Question

A uniform plank of mass $m=1\text{kg}$ and of sufficient length , which is free to move only in the horizontal direction is placed upon the top of a solid cylinder of mass $2m$ and radius $R$. The plank is attached to a fixed wall by means of a light spring of spring constant $k=7\text{N/m}$. Assuming , there is no slipping between cylinder and the plane system, and between cylinder and the ground. Find the Angular frequency of small oscillations of the system.

• A. $2\text{rad/sec}$
• B. $1\text{rad/sec}$
• C. $3\text{rad/sec}$
• D. $4\text{rad/sec}$

Answer 1

The correct option is A $2\text{rad/sec}$

Suppose that the plank is displaced from its equilibrium position by $x$ at time $t$, the centre of the cylinder is therefore displaced by $\frac{x}{2}$.
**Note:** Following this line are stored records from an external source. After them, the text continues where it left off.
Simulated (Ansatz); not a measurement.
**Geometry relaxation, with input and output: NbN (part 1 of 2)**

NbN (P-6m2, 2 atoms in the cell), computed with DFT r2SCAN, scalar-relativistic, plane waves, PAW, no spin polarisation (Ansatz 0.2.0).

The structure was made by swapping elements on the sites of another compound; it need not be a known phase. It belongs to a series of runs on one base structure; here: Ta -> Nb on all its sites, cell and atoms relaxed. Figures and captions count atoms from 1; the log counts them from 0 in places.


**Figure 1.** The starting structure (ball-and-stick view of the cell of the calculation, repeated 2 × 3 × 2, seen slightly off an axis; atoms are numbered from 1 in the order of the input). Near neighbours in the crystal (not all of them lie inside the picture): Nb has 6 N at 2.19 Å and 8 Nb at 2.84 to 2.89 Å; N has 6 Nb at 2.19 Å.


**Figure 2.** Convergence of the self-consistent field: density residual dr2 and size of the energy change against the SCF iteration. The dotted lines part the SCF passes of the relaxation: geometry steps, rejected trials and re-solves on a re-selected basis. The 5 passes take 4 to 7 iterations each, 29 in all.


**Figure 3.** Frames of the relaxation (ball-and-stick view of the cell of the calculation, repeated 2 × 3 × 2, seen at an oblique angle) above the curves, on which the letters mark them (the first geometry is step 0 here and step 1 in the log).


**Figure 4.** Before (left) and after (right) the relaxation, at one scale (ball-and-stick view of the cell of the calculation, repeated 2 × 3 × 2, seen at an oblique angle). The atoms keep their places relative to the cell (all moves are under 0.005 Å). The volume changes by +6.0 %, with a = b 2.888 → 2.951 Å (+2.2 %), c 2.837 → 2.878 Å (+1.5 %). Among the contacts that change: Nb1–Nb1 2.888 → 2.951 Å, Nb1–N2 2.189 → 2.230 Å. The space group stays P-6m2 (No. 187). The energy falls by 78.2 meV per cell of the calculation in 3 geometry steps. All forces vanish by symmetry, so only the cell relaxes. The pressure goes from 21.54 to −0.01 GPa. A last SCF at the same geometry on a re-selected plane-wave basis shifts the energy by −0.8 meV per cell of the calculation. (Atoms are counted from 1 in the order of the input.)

The total energy of the system is given by,

$E=K\text{(Plank)}+U\text{(Spring)}+K\text{(Cylinder)}$

$E=\frac{1}{2}{m}_1{v}_1^2+\frac{1}{2}k{x}^2+\frac{1}{2}{m}_2{v}_2^2+\frac{1}{2}I{\omega }^2$

$E=\frac{1}{2}m{\left(\frac{dx}{dt}\right)}^2+\frac{1}{2}k{x}^2+\frac{1}{2}2m{\left\{\frac{d}{dt}\left(\frac{x}{2}\right)\right\}}^2+\frac{1}{2}(\frac{1}{2}2m.R^2){\left\{\frac{1}{R}\frac{d}{dt}\left(\frac{x}{2}\right)\right\}}^2$

$\Rightarrow E=\frac{1}{2}\left(\frac{7}{4}m\right){\left(\frac{dx}{dt}\right)}^2+\frac{1}{2}k{x}^2$

Since, all the forces acting on the system are conservative, total energy of the system remains constant.

Differentiating on both sides with respect to time , we get,

$\frac{7}{4}m\frac{dx}{dt}\frac{d^{2}x}{d{t}^2}+kx\frac{dx}{dt}=0$

At time $t$ , $\frac{dx}{dt}\ne 0$

$\therefore \frac{7}{4}m\frac{d^{2}x}{d{t}^2}+kx=0$

$\Rightarrow a+\frac{4k}{7m}x=0$

Where $a$ is acceleration.

Comparing the above equation with $a=-{\omega }^{2}x$, we get,

$\omega =\sqrt{\frac{4k}{7m}}$

From the data given in the question ,

$\omega =\sqrt{\frac{4\times 7}{7\times 1}}=2\text{rad/sec}$

Thus, option (a) is the correct answer.